Chronicles of Elaine Enlightening

I found myself buying into the belief that teenage puppies are so difficult.  It’s a fact that the pounds are full of dogs  between the ages of 9 months and 3 years, but when I caught myself feeling impatient with my puppies perceived unruliness I realized that I was buying into the belief that things are the way they are and there is nothing I can do about it.  Since the Law of Attraction is working all the time and I do create my own life, then why on earth would I blame my puppies for my impatience.  My ego is still telling me, while I write, that it’s crazy to think I have any power and control over how my teenage puppies react. Like I have mentioned in earlier posts, I have seen the different way my puppies respond to me vs my son, in the exact same situations, showing that it’s my limiting beliefs are driving my results.
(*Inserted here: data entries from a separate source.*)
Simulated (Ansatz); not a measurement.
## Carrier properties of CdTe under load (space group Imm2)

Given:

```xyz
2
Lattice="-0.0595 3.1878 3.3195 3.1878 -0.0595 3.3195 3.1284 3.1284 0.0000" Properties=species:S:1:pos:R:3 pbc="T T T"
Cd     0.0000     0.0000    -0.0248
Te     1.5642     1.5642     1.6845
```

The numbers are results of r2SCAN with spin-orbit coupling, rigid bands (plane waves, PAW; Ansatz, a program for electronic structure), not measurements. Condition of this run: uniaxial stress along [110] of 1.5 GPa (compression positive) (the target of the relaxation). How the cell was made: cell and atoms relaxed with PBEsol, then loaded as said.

Today, I took my puppies for a walk on this very warm spring day.  As I put their leashes on, I was tempted to grab the gentle leader, but realized that I was starting to buy in to the belief that a different leash is going to fix the problem, that my puppies are barking more when outside than ever before.  The Dog Whisperer prefers a simple slip leash over any other.  If it is put on high on the neck then you have the necessary control you need. But, mostly he teaches that its the energy you use that will make a difference in how the dogs respond.  I’ve seem him take a dog that barked incessantly, so much that the neighbors complained, and in a few minutes he had it not barking.  He does this over and over, so I am convinced that when dogs have issues, it’s the owners who need to shift something.  

So, I put on their slip leashes on and headed out to practice my “Dog Whisperer” skills.  It was a good walk, except for when I felt like the puppies wouldn’t listen to me, when I asked them to sit. This is very interesting, because via tapping, I have discovered that this has been a pattern in my life with people to, the belief that people don’t listen to me.  The truth is that if I wanted to be heard, I would be.  Period.  

Meanwhile, I’ll keep tapping away on my fear of being heard.